Oversupply will continue to plague the European benzene market into 2019, with any sustainable pick up in spot prices only likely when the cracker and refinery maintenance season begins in the second quarter.
Benzene supply length has built up because of severe logistical bottlenecks caused by extremely low water levels on the Rhine river. These should ease by spring, enabling resumed consumption of ethylbenzene/styrene, cumene/phenol and cyclohexane (CX) production, the main segments disrupted in 2018.

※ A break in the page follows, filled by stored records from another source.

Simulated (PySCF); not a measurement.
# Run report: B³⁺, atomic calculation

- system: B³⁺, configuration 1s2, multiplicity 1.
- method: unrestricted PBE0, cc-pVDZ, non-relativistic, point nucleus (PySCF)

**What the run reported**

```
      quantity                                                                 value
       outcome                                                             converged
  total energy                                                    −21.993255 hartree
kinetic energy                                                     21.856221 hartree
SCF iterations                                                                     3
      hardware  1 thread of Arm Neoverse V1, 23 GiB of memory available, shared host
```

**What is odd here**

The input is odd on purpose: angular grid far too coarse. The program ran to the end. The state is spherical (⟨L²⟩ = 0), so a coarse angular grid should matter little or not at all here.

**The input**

The Rhine issues have contributed to spot prices for benzene having languished, with the front month reaching $560/t cif ARA, the lowest since January 2016. But other issues have weighed on the spot price, including the steep fall in upstream crude and naphtha values, unplanned downstream production issues, increased imports, and a lack of arbitrage opportunities.
Crackers and refineries are likely to run hard in the first quarter of 2019 ahead of the spring maintenance season, boosting supply of feedstock pygas and reformate. There will be a heavy cracker shutdown season in the spring, with predominantly naphtha-fed units shutting for six to eight weeks in Antwerp, Belgium, in Moerdijk, the Netherlands and in Boehlen, Germany. Pygas exports to the US have slowed since the second half of 2018, as the US also grappled with surplus benzene availability.
Increased benzene imports, mainly from India, Turkey and the Mideast Gulf, continue to boost supply in Europe, particularly in the Mediterranean region. Net imports into northwest Europe reached 944,100t in the January-September period, up from 843,100t a year earlier. India shipped 305,000t into northwest Europe in that time, exceeding the 182,000t in all of 2017. Shipments from India, mostly from conglomerate Reliance Industries, were running at 40,000-45,000 t/month in the third quarter, more than double the year-earlier levels.
These cargoes are fulfilling a large share of import demand in Spain, the UK and Benelux and have significantly reduced liquidity in the spot market.
The nine-month data took into account exports to the US of 70,000t. Of that, 50,000t moved in August when arbitrage opened as US consumption increased and limited benzene cargoes went to the US from Asia-Pacific.
Strong paraxylene (PX) markets globally, well supported by robust downstream polyester demand, will keep disproportionation units operating at high rates in Europe for most of the first half of 2019. These will slow down in the second half when new PX capacities in China come on stream.
The restart of Indorama's 700,000 t/yr purified terephthalic acid (PTA) plant in Sines, Portugal, last June buoyed European PX consumption. The plant shut in 2014, when previous owner La Seda de Barcelona became insolvent. PX is a key raw input for PTA production. High disproportionation run rates will bring more co-product benzene into an already well-supplied market.
Disproportionation units account for less than 10pc of benzene capacity in Europe each year.
Benzene spot prices are likely to stabilise and then steadily pick up in the second quarter, when cracker and refinery turnarounds begin and Rhine-related logistics issues dissipate. Tempering any upside for spot prices will be scheduled maintenance shutdowns in styrene, which accounts for 45pc of benzene consumption in Europe. Production units in the Netherlands and Belgium are likely to be down for maintenance, starting in the second quarter and running into the third quarter.
All other units are likely to run hard at this time, with the styrene supply shortfall fulfilled by steady shipments from the US.
The automotive market will drive styrene demand. There was a steep fall in the fourth quarter of 2018, after the introduction of tighter emissions testing rules in cars in September. The seasonal upturn in the packaging and construction markets will also underpin demand.
Imports of styrene feedstock ethylbenzene from the US are increasing, reaching almost 50,000t in the second and third quarters combined, from zero in the first quarter and 13,400t in the whole of 2017. The US has been shipping more styrene to Europe, previously intended for China, since the second half of 2017, when the Chinese government introduced antidumping duties on US styrene imports. Further restrictions came into force this year as the US-China trade dispute escalated.
The benzene-naphtha spread should return to around the $200-250/t range during the first half of 2019. Benzene's premium to feedstock naphtha averaged $118/t in the first half of December and $232/t in 2018, down from $374/t in 2017.